Officers to pilot mobile and digital policing
Cumbria Constabulary is embarking on one of the biggest technological advancements in its history by introducing Smart Devices to all front line officers and selected staff.
Every officer, PCSO and Special Constables will be issued with a Smart Device which will replace pocket notebooks and digitise the most common policing processes. Some of these are standalone processes, whilst others over time will integrate with different systems. This digitisation will enable officers to complete policing processes without having to return to a station.
The launch of these devices will commence on Monday 27th April 2015. Prior to that a user group of more than 50 officers and staff, of differing ranks and roles, will act as a pilot group from Monday 30th March 2015.
The Constabulary has made an investment of approximately £1.8 million, over the next three years, into mobile and digital working. This money has been provided by the Police & Crime Commissioner Richard Rhodes and the Home Office Innovation Fund.
Temporary Assistant Chief Constable Steve Johnson said:
“This initiative will exploit technology to maximise the efficiency and effectiveness of policing on the front-line.
“As a result of this project, there will be an increase in the amount of time officers are able to spend in the community, keeping people safe and dealing with crime.The device includes an e-notebook which will enable us to record information and assist officers in their daily duties.
“This advancement in technology is an exciting one for the force and one which will have a positive effect on the service we offer to our communities.
“The pilot group will be using these devices in their daily duties and will provide feedback on any potential issues prior to the devices being rolled out across the force.

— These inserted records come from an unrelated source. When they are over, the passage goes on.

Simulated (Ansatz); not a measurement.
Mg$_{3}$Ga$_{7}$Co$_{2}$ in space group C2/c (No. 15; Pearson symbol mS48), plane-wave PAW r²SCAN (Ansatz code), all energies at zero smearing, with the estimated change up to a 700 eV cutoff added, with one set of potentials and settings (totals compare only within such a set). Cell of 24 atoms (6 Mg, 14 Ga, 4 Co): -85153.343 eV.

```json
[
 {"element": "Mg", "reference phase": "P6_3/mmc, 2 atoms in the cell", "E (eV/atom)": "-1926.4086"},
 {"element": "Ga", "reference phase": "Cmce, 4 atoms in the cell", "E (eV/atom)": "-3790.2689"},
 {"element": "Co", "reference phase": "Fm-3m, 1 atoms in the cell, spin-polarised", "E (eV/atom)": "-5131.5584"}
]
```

“The investment into mobile and digital working will enable the Constabulary to save money as well provide a better policing service to the people of Cumbria.”
Cumbria Police and Crime Commissioner Richard Rhodes said:
“I am pleased to support this exciting and innovative project, which is part of the ongoing programme of work to review the way that policing is delivered in the county and optimising the benefits of new technology. It is no secret that the funding of police services locally and nationally faces many challenges ahead, and it is only by transforming how we deliver those services that the savings can be made whilst keeping our communities safe.”